When building environments that require dynamic weather coverage, the Top Projection Shaders Pack Unity workflow provides a highly efficient alternative to manual texture painting or complex vertex color setups. Using 1.0.0, we can leverage triplanar mapping restricted to the Y-axis to simulate snow, sand, or moss accumulation across any mesh, regardless of its underlying UV layout. This is particularly effective for static world geometry where you need consistent top-down coverage that doesn’t stretch on vertical cliffs.
Technical Overview
- Shader Architecture: Supports both PBR (Metallic/Specular) and optimized Blinn-Phong for mobile bottlenecks.
- Projection Logic: World-space triplanar mapping ensures that as you rotate a rock or prop, the “snow” always stays on the top surface.

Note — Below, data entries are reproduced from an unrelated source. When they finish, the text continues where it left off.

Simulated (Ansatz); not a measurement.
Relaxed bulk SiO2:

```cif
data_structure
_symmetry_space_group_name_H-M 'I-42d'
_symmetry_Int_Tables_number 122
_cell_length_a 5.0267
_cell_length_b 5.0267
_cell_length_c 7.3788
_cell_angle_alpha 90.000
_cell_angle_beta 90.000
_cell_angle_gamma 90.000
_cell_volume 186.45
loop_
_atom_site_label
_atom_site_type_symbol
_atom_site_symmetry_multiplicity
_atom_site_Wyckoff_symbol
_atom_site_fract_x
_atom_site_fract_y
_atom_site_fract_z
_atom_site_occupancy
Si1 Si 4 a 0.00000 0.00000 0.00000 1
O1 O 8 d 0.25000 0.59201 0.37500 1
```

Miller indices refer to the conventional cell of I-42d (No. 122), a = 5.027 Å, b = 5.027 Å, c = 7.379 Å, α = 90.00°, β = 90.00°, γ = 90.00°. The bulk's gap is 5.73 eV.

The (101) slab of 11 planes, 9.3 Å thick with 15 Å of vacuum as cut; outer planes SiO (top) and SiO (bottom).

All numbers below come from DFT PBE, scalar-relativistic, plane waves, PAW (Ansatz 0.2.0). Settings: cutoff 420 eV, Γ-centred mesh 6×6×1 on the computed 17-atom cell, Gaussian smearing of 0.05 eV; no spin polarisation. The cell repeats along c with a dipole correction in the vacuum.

- Optimization: Low-end variants support SM2, making it viable for Google Cardboard or older mobile hardware without breaking the draw call budget.
Integration Tips
To integrate this into an existing URP or Standard project, swap your environment materials with the provided PBR Opaque or Cutout variants. If you are using the Amplify Shader Editor, you can open the source nodes to inject custom logic, such as distance-based fading or height-masking. One common gotcha: because the shader relies on world-space normals for projection, ensure your meshes have properly calculated normals; otherwise, the projection transition will look jagged. This asset pairs exceptionally well with GPU Instancer to handle large forests with uniform moss coverage without unique material instances for every tree.
Best Use Cases
- Open World Survival: Essential for implementing a global “Winter” state. By adjusting the Projection Intensity property via a global shader variable, you can transition an entire map from summer to winter without re-baking textures.
- Mobile Platformers: The Blinn-Phong optimized shaders allow for high-fidelity sand or moss effects on low-power devices where full PBR calculations would tank the frame rate.